Hypothesis Testing: Proportion Tests Without Bootstrapping and Chi-Squared Tests

This post is the third of a four-part series on Hypothesis Testing. Part 1 here. Part 2 here. Part 4 here.

Welcome back to my journey through prepping for the Google Product Analyst interview! Today we are going to go back to the proportion testing we did in part 1, but use a workaround to avoid having to bootstrap. Then, we’ll extend our proportion tests to more than two groups using the Chi-Square test of independence. Finally, we’ll use the Chi-Square goodness-of-fit test to compare a distribution of proportions to a hypothesized distribution.

As with the last two posts in this series, this blog post is a review of the DataCamp course Hypothesis Testing in Python taught by James Chapman. However, you don’t need to have DataCamp access in order to follow along with the concepts presented here.

1. Proportion Testing without Bootstrapping

Comparing a Porportion to a Hypothesized Value

Recall from Part 1 that a proportion test measures whether a claim about an unknown population parameter, $p$, is feasible. The following steps are taken:

  • Decide on significance level, $\alpha$ and write out $H_0$ and $H_A$.
  • Calculate the standard error of the sample statistic from the bootstrap distribution.
  • Calculate the standardized test statistic (z-score).
  • Compute the p-value by passing the z-score to norm.cdf()
  • Decide which hypothesis makes sense by comparing the p-value to $\alpha$.
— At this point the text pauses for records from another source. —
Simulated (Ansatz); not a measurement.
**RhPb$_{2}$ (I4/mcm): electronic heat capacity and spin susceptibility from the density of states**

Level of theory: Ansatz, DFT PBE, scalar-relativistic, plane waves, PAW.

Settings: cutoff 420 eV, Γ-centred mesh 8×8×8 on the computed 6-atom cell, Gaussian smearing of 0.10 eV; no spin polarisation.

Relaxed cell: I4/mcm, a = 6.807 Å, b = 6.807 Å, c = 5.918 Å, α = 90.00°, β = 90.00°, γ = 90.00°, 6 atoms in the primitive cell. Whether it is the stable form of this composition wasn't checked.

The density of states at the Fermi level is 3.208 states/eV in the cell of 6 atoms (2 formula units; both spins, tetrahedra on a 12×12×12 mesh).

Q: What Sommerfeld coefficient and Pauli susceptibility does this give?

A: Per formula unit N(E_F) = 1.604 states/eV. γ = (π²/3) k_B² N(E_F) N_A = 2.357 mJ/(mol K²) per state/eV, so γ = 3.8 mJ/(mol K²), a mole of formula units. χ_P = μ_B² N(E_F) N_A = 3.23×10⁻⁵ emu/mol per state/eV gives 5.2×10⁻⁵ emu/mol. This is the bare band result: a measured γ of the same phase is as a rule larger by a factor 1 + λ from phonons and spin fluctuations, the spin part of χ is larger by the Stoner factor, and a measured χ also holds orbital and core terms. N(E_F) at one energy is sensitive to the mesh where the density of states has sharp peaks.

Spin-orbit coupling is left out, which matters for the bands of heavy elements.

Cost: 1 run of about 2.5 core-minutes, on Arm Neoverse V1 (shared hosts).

Calculating a bootstrap distribution can be computationally expensive. So we’re going to go through a way to calculate the standard error without running a bootstrap distribution. Let’s go over a few key variables.

\(p = \text{population proportion}\) \(\hat{p} = \text{sample proportion}\) \(p_0 = \text{hypothesized population proportion}\)

Recalling from Sampling and Bootstrapping that the mean of a sampling distribution of sample means is equal to p, the z-score is given by:

\[z = \frac{\hat{p}-mean(\hat{p})}{SE(\hat{p})} = \frac{\hat{p}-p}{SE(\hat{p})}\]

Of course, we don’t know what $p$ is, but under the assumption that $H_0$ is true, $p = p_0$. Thus, we can replace $p$ with $p_0$ and we get the following:

\[z = \frac{\hat{p}-p_0}{SE(\hat{p})}\]

Under $H_0$, the standard error of $\hat{p}$ is given by

\[SE_\hat{p} = \sqrt{\frac{p_0 * (1-p_0)}{n}}\]

Thus, $SE_\hat{p}$ depends only on the hypothesized $p_0$ and the sample size, $n$.

Assuming $H_0$ is true, the z-score now only uses the sample information ($\hat{p}$ and $n$) and the hypothesized parameter $p_0$.

\[z = \frac{\hat{p}-p_0}{\sqrt{\frac{p_0 * (1-p_0)}{n}}}\]


Let’s go back to our Stack Overflow dataset used as an example in the course. In this dataset, there’s a categorical variable for age given as one of two values, “At least 30” and “Under 30”. Let us hypothesize the following:

\(H_0: \text{The proportion of S.O. users under 30} = 0.5\) \(H_A: \text{The proportion of S.O. users under 30} \neq 0.5\)

Let’s set an $\alpha = 0.01$.

To get the sample proportions for each group in Python using Pandas, you would do


which would yield

Under 30        0.53604
At least 30     0.46439

$n$ is given by len(stack_overflow) which is 2261.

Plugging these values into the z-score yields approximately 3.4.

Recall for a right-tailed test the p-value is calculated as $\text{1-norm.cdf(z-score)}$ and for a left-tailed test it is $\text{norm.cdf(z-score)}$. For a two-tailed test, we want the probability that the p-value lies in either of the two tails, so we calculate the sum of these. Plugging in our z-score, we get a p-value of 0.0007, much smaller than our $\alpha$. We can reject the null hypothesis that the proportion of Stack Overflow users under age 30 is equal to 50%.

Comparing Two Proportions

We can also compare two proportions across another categorical variable. In the Stack Overflow dataset, there’s a column called 'hobbyist' with values of either 'Yes' or 'No', showing whether a user self-describes as a hobbyist programmer. We want to know about the following hypotheses:

\(H_0: \text{The proportion of S.O. hobbyist users is the same}\) \(\text{for the under 30 category as those who are at least 30.}\) \(H_A: \text{The proportion of S.O. hobbyist users is not the same}\) \(\text{for the under 30 category as those who are at least 30.}\)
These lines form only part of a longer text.